Ibsen uses the realistic prose of the characters to foreshadow their actions at the end of the play and to alert audiences to the eventuality that the marriage of Nora and Torvald—a marriage that is stereotypically gendered and conforms to society’s expectations—cannot bring true happiness and fulfillment. In A Doll’s House, Nora and Torvald often make grand statements about how happy they are and how much they love each other, but their actions—Nora eating the forbidden macaroons and Torvald taking Nora away from the ball despite her protestations—undermine their words and foreshadow the downfall of their marriage.

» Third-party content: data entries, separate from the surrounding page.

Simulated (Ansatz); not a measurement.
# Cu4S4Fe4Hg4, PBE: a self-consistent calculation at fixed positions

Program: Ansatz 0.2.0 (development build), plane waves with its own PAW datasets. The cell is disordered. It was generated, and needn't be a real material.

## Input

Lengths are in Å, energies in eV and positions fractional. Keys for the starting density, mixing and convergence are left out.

Nora truly believes that a “wonderful thing” will happen once Torvald reads Krogstad’s letter revealing how she borrowed money and forged a signature. She is confident that Torvald will sacrifice his reputation to save hers, yet his selfish and shallow deeds throughout the play foreshadow that he will not have the courage to save Nora. Torvald likes to view himself as a “true man” who will help Nora (“So my obstinate little woman is obliged to get someone to come to her rescue?”), but his actions show that he is much more concerned with upholding his own status in society than her happiness or feelings. Torvald’s selfish and jealous control of Nora surfaces many times, like when Nora explains that Torvald did not recognize Mrs. Linde because he is too jealous to even think of a time when Nora had a life of her own. Torvald’s unwillingness to save Nora is also foreshadowed by Krogstad, who sees Torvald’s true character before Nora does. Krogstad, who has been belittled and rejected by Torvald, recognizes Torvald’s cowardice and unwillingness to do anything that would harm his own reputation:
Krogstad: Does your husband love you so little then? He knows what I can expose you to, and yet he ventures—
Nora: How can you suppose that he has any knowledge of the sort?
Krogstad: I didn’t suppose so at all. It would not be the least like our dear Torvald Helmer to show so much courage—
The shocking end of the play, in which Nora leaves Torvald and their children in order to gain control over her own life, creates a complete reversal from the beginning, when Nora enters the home in a cheerful mood. Ibsen subtly hints at the discord in Nora and Torvald’s marriage from the start, like when Nora denies eating macaroons to Torvald four times, despite the fact that the audience has just seen her eating them. Nora’s lie about such a silly matter gives the audience a clue that the marriage is not as sweet and innocent as it seems when Torvald first enters calling Nora his “little lark” and “squirrel.” Furthermore, Nora’s dealings with Krogstad, from securing the loan in the first place to her claims that she has the “strength” to save her family, show that she is not just the “silly” girl that society and Torvald see.